Cantons with Zero Inheritance Tax for Direct Descendants
The majority of Swiss cantons have abolished inheritance tax for spouses and direct descendants. These cantons are particularly attractive for families looking to pass wealth to the next generation:
- Zurich
- Bern
- Luzern
- Uri
- Obwalden
- Nidwalden
- Glarus
- Zug
- Schwyz
- Fribourg
- Basel-Stadt
- Basel-Landschaft
- Schaffhausen
- Appenzell Ausserrhoden
- Appenzell Innerrhoden
- St. Gallen
- Graubunden
- Aargau
- Thurgau
- Ticino
- Vaud
- Valais
- Geneva
- Neuchatel
- Jura
In these cantons, spouses and children pay no inheritance tax at all. This makes Switzerland one of the most favorable jurisdictions in Europe for intergenerational wealth transfer.
Cantons That Still Tax Direct Descendants
A small number of cantons still impose inheritance tax on direct descendants, though at reduced rates compared to other beneficiaries:
Schwyz
Schwyz taxes direct descendants at rates ranging from 0.5% to 3%, depending on the size of the inheritance and the degree of relationship. For a child inheriting CHF 1 million, the effective rate is typically around 1% to 1.5%.
Zug
Zug is known for its low overall tax burden, but it does impose a modest inheritance tax on direct descendants. Rates range from 0.5% to 2%, with generous exemptions for smaller estates. A child inheriting CHF 2 million might pay around CHF 10,000 to CHF 20,000 in inheritance tax.

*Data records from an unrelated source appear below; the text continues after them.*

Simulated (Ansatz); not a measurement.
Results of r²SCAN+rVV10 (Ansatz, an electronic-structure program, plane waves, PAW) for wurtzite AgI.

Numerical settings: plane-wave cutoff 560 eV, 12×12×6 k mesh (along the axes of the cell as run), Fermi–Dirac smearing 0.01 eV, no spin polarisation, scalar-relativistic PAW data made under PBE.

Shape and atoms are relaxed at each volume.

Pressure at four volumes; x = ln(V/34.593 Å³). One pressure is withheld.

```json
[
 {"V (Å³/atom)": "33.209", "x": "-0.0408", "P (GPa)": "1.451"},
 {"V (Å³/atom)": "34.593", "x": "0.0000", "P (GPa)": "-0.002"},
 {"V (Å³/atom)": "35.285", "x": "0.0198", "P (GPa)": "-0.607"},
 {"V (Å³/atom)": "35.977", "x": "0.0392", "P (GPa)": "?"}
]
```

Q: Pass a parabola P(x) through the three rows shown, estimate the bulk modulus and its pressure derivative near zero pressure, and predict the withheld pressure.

Tax Rates for Non-Exempt Beneficiaries
For beneficiaries who are not spouses or direct descendants (siblings, nieces, nephews, friends, charities), the rates are substantially higher. Here is a comparison across several cantons:
| Canton | Siblings (approx.) | Unrelated (approx.) |
|---|---|---|
| Zurich | 3% to 6% | 6% to 15% |
| Bern | 2% to 5% | 5% to 12% |
| Geneva | 5% to 10% | 10% to 25% |
| Vaud | 4% to 8% | 8% to 20% |
| Ticino | 3% to 7% | 7% to 18% |
| Basel-Stadt | 3% to 6% | 6% to 15% |
These rates are progressive, meaning larger inheritances face higher marginal rates. Some cantons also apply age-based reductions, with younger beneficiaries paying less.
Gift Tax During Lifetime
Most cantons that levy inheritance tax also impose a gift tax on lifetime transfers. The rules generally mirror the inheritance tax rules: spouses and direct descendants are exempt in most cantons, while other beneficiaries face tax.
Making gifts during your lifetime can be a useful planning tool in some situations, particularly if the canton’s gift tax rates are lower than the inheritance tax rates. However, many cantons have anti-avoidance rules that treat gifts made within a certain period before death as part of the estate for inheritance tax purposes.
International Considerations
Switzerland has double tax treaties on inheritance tax with only a handful of countries. The most notable are:
- United States (estate tax treaty)
- Germany (inheritance tax treaty)
- France (inheritance tax treaty)
- UK (no specific inheritance tax treaty, but double taxation relief is available under domestic law)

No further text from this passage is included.